A Regenerative Circle: From Crops to Compost
In this video, take a tour of Māʻona Community Gardenʻs vermicompost system and see how Aunty Chantal turns food and paper waste into an incredible soil amendment for local farmers.
First, local farmers work hard to grow their crops before bringing them to the Hawaiʻi ‘Ulu Cooperative. Once farmers drop off their produce at the facility, co-op staff processes to create minimally processed, frozen and refrigerated products that can be found at local grocery stores and on the Co-op’s online store. Products are also available wholesale to other food manufacturers and food service establishments like cafés, restaurants and hotels.
Chantal Chung describes the composting partnership between the Māʻona Community Garden and HUC as a “Huge Regenerative Circle” in this video.

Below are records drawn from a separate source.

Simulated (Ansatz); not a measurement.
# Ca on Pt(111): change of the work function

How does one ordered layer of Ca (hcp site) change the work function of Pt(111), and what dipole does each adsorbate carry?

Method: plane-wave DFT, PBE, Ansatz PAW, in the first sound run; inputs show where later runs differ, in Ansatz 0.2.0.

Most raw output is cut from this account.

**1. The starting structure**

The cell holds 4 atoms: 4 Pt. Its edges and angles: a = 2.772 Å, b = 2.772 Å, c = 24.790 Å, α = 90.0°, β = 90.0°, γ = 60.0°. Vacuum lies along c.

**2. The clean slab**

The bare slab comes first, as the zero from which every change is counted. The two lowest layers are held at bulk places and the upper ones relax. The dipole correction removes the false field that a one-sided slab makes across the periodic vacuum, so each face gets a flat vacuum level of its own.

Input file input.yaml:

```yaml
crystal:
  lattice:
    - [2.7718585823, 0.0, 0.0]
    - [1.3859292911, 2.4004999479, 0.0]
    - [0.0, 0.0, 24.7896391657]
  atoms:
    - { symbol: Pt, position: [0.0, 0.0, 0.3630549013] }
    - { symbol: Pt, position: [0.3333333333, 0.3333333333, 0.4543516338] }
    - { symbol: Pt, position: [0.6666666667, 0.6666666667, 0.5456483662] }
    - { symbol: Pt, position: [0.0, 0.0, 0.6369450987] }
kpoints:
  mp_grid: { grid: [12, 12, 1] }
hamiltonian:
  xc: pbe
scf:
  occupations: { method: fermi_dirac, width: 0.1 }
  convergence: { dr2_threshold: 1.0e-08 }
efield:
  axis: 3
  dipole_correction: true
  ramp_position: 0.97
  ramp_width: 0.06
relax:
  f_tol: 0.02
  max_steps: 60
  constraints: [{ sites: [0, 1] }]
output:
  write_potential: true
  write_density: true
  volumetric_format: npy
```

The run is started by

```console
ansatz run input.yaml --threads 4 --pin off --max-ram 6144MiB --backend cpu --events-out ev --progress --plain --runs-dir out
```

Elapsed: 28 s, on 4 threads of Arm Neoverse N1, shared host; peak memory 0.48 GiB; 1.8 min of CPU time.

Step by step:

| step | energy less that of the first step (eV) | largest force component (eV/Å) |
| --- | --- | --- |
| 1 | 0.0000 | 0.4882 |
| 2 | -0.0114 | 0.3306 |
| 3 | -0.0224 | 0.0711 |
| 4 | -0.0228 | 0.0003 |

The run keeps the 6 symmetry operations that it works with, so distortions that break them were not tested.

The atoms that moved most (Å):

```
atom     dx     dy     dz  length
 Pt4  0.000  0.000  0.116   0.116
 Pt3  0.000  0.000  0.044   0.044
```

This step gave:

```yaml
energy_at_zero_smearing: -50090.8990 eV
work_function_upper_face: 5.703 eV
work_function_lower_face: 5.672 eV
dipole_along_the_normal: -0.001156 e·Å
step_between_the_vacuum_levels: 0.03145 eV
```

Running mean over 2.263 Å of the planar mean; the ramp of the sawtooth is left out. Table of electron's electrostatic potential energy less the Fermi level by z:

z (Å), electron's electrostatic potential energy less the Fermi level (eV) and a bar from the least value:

All of the organic waste from processing — including skins, cores, and trimmings — is loaded up into buckets and bins, and brought to the Māʻona Community garden in Hōnaunau. There, the waste is segregated into either sixteen hot composting bins (thermophilics) or one worm composting bin (vermicompost).
Next, paper waste – including cardboard boxes and shredded paper also gathered from the Co-op’s facility – is layered in the bin like a giant food waste "lasagna." Then the microbes and worms take over the work; the whole process from food waste entering the garden to finished compost takes between 4-6 months.
The resulting compost is distributed to community gardeners at Māʻona and back out to local farmers — who in turn use it to grow more breadfruit, sweet potato, squash, and other crops that are then brought to the co-op for processing, creating new organic waste that keeps the cycle going. It’s one “huge circle, a regenerative circle from start to finish” Chantal says before smiling with a handful of her well-fed and hard-working worms.